Everyone likes to talk about the 5 or 10 pitfalls or and challenges when doing your Disaster Recovery Planning, as an example here from Jeff Byrne of the Teneja Group, http://searchsmbstorage.techtarget.com/tip/Common-pitfalls-in-disaster-recovery-procedures. I say there are simply 3: Planning, Don’t just do the easy stuff, and Don’t set and forget.
Planning
It is critical to architect your Disaster Recovery solution with a focus on each applications importance to your business. Don’t assume classic assignments of Tier 1 and 2 applications. Discuss with the business owners how they use each application and its importance to delivering revenue and critical services.
Understand the impact of lost data for each application. More importantly each file associated with an application. This might seem like a daunting task, but it will save your business and reduce the cost of your DR implementations. Managing your DR at the application file level can save you time and money from unneeded synchronization cycles while only targeting critical files that impact the viability of the application and its performance. This reduces burden on the WAN and in a cloud DR implementation save considerably on storage while ensuring a high Recovery Point Objective (RPO) is met.
Understand what the tolerance is of the application full availability after a DR event. How quickly do you need an application up and running? Maybe 10% of your businesses application need sub 5-minute Recovery Time Objectives (RTO). The rest of the applications have tolerances even as great as up to 24 hours. Balancing cost and availability allows you to selectively determine the staging and provisioning of the application’s DR instance. An application that can tolerate an RTO greater than an hour can live in stasis saving compute resources and only those hyper critical applications need to be consuming compute and networking overhead on-going.

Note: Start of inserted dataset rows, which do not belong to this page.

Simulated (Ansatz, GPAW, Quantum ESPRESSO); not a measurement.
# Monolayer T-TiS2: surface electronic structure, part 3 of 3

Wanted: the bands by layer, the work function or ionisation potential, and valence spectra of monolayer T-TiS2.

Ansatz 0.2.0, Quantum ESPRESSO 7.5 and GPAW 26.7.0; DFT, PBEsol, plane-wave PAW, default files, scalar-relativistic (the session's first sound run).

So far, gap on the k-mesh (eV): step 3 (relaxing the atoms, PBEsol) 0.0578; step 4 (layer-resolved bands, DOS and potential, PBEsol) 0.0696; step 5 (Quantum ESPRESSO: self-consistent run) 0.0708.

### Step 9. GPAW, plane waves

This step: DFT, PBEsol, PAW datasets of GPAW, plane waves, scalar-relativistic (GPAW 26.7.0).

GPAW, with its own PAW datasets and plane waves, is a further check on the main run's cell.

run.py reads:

What is your overall IT architecture? In a hybrid environment you will have physical and virtual serves across data centers, public, and private clouds. After a DR event where do you want each of your applications primary instance to exist? Is it remaining in the cloud, or does it need to rehydrate back to a physical instance and location? Understanding these questions lets you make decision on how you provision each application’s DR instance. This is important to ensure performance expectations are being met and helps in balancing data center and cloud resources costs.
Don’t do the easy stuff first
I talk with so many customers that tell me they have 80% of their applications in a Disaster Recovery plan. When I ask what about the other 20% they tell me: “It was the hard stuff”, “the applications are on physical servers”, or “It is a legacy application”. Further inquiry about the critical nature of those absent applications customers tell me that those are the crown jewels and they are relying on simple backup copies, worse yet it is on tape! This is insane, there is no application that can’t be included in a Disaster Recovery Plan, and it doesn’t have to be as hard as you think. There are Cloud Management Platform solutions that include Disaster Recovery as a feature. These CMP solutions accommodate all applications, physical and virtualized, in data centers and clouds. Protect your crown jewels not just the easy stuff.
These CMP solutions also save your IT department time and resources. They eliminate multiple point products and their support costs. They simplify the environment and reducing resource needs. These CMP solutions also provide cloud resource management, improving cloud governance and cost management. Some even provide the ability to have cloud resources self-provisioned by application owners while ensuring application templates and distribution adhere to IT and business standards.
Don’t Set and forget
Another frightening trend with IT departments is the set and forget habit. Since we don’t (hopefully) have DR events happen all the time testing the system doesn’t have a high priority. The disruptive nature of some DR implementations requires down time, and upgrades and maintenance take precedence. Just like eliminating 20% of applications from the DR plan, not testing on a quarterly basis is ludicrous. Take a lesson from anyone who attempted to do a restore of a critical application from a tape backup and had it fail. There are solutions that are non-invasive and non-disruptive, there is no excuse to Test, Test, Test, and Test.
In Conclusion
Plan, build a Run Book so the process for each application is documented and not a one size fits all approach. Don’t leave any application behind, this is your companies life blood and there is no excuse for not having every application protected. Inspect what you expect, watching the clock tick away with fingers crossed waiting for your DR instance to come alive is not the time to test the system, but it probably will be the time to update your resume.